Task
A property search service contacted us. There is a need to constantly collect data from competitor’s web-sites for this service to work properly, so users would be given accurate information.
The task was to develop a microservices using Django, which would be able to collect flats, apartments and house-layouts data from competitors website.
Project info
Timeline - 1.5 months
Budget - 4 000 $
Team - 1 person
Project features
1. Collected data is need to be “cleansed”, so no one could notice the parsing
2. Source-website has an unusual structure: objects do not have pass-through authentication, information is given in 3 different languages, and amount of information may be different, depending on a language used
3. Web-site has parsing protection
Solution
We developed Django app which periodically bypasses a source-website protection and updates the data. As the source-website is big, parsing was segmented by objects. Every segment can be managed via admin panel:
A lot of content on the source-website is hidden behind interactive elements such as pop ups, content sliders, external links disclaimers. To solve this problem, we used a “Selenium” (a tool aimed at supporting browser automation). Using this tool, we’ve been able to emulate user’s actions on a web-site and get hidden content. Usage of “Selenium” also solved a problem with parsing protection. As we clicked on web-site’s pages, program did not identify us as bot.

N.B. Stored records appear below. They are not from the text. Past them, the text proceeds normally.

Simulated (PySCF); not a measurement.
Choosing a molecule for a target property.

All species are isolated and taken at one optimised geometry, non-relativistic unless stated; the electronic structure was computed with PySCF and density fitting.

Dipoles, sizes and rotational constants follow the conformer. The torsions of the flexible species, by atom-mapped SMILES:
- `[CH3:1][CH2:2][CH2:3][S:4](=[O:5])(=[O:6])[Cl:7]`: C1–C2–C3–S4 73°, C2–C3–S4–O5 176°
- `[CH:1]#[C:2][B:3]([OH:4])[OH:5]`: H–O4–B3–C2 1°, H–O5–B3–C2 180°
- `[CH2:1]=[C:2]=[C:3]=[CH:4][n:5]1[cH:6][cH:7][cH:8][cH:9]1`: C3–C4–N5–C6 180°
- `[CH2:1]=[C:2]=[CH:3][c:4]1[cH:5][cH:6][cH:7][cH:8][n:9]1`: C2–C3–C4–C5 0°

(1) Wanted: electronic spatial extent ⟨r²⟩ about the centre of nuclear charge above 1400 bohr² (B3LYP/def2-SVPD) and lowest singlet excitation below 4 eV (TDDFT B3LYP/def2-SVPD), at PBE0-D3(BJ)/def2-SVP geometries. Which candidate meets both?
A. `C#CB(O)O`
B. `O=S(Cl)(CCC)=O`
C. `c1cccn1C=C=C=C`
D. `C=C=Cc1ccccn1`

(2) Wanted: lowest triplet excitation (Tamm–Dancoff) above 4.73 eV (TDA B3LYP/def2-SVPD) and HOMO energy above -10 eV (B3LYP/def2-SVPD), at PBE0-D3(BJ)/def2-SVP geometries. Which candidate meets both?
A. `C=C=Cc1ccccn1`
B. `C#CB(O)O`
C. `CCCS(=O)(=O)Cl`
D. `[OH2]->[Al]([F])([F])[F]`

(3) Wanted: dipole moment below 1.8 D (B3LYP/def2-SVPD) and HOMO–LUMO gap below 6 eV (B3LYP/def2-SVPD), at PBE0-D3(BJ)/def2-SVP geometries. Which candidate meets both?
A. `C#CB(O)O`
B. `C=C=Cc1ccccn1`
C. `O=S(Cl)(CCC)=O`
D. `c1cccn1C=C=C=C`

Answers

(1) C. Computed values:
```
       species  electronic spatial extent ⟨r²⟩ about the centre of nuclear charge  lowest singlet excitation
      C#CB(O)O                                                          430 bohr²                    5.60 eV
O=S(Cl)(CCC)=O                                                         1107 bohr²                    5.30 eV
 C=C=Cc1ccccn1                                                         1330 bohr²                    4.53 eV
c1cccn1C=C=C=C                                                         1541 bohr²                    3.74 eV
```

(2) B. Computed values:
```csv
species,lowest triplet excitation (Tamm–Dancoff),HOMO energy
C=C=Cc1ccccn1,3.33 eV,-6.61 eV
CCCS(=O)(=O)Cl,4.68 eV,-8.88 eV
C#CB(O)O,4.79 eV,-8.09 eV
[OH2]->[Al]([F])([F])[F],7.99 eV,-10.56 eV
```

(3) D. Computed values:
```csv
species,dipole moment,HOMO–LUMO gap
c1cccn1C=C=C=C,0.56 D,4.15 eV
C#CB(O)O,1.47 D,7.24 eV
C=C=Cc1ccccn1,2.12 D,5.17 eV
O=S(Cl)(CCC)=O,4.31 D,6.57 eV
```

Collected data went through two more additional services: paraphrasing tool and translator. As the content on the source-website differs depending on a language used, occur situations in which fields of the objects are filled only on one of three languages. After parsing we did a cross-validation between languages versions of website. Then, if it was possible, we filled in blank fields with information translated from other language website version.
Then, using an artificial neural network, we rewrote sensitive to copyrights texts. For example, descriptions from sellers. We used external service from RapidAPI marketplace for rewriting.
Implementation
For a comfortable use, we did some updates for admin panel:
Added many filters and icons:
Created a custom screen with settings:
And we also prepared detailed guides about service deployment to client’s infrastructure.
Results
The project was done due to deadline and was handed to our client. The microservice is constantly working in IT infrastructure of a client and it is updating data on property. In the future we are going to develop such services for other sources.